NetSuite has announced an extension to its SP100 program that sees it endeavour to woo more resellers. In doing so, it is recognising the need to move on as it works towards its next revenue goal. From the press release:
- The option to realize 100 percent of a new customer's first-year revenue, with a 10 percent share of renewals in future years. New partners may also choose NetSuite's conventional revenue-sharing agreements while enjoying the other benefits of the SP100 program;
- The NetSuite SuiteStart Service, designed to give partners immediate mastery of the cloud, and a shorter horizon to initial customer wins;
- Waivers of first-year program enrollment fees for new channel partners (an immediate $5,000 value);
- Free first-year training in the NetSuite sales training and methodology courses for up to three sales reps;
- Comprehensive go-to-market support, including marketing templates, start-up leads, and access to ongoing leads for top-performing partners;
- A free NetSuite license for partners, in good standing, to use to operate their own business.
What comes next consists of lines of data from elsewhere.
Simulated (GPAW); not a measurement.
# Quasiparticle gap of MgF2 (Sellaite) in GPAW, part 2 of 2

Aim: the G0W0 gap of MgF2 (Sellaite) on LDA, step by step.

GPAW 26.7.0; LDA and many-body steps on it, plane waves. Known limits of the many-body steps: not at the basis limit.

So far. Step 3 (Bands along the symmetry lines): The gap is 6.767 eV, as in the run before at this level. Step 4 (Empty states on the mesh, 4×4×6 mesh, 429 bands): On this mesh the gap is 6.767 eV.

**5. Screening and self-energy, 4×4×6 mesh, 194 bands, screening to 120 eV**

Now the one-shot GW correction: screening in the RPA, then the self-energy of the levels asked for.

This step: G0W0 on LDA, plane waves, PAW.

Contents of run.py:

Some of these features remind me of what SAP is offering its Business ByDesign partners and when I challenged Craig West, NetSuite's channel chief, he stopped short of acknowledging the plan as 'me too' but ruefully said: "We've been working on this some time but yeah, I wish we had been first on some of these."
More importantly, I see this as a sign that NetSuite is realising that it needs to mature as a company. In a recent discussion with colleagues, we noted that Zach Nelson, NetSuite's CEO has been relatively quiet of late. While we don't doubt he'll take a poke at one or both of Microsoft and SAP at the next earnings call, the fact is NetSuite is at one of those defining inflection points for a software vendor.
Having reached around $200 million in annual revenue, the next goal must be $500 million. NetSuite knows it cannot get there alone and so has to offer substantive incentives to attract VARs. The option to take 100% first year revenue is clearly an attraction and a significant sacrifice on NetSuite's part.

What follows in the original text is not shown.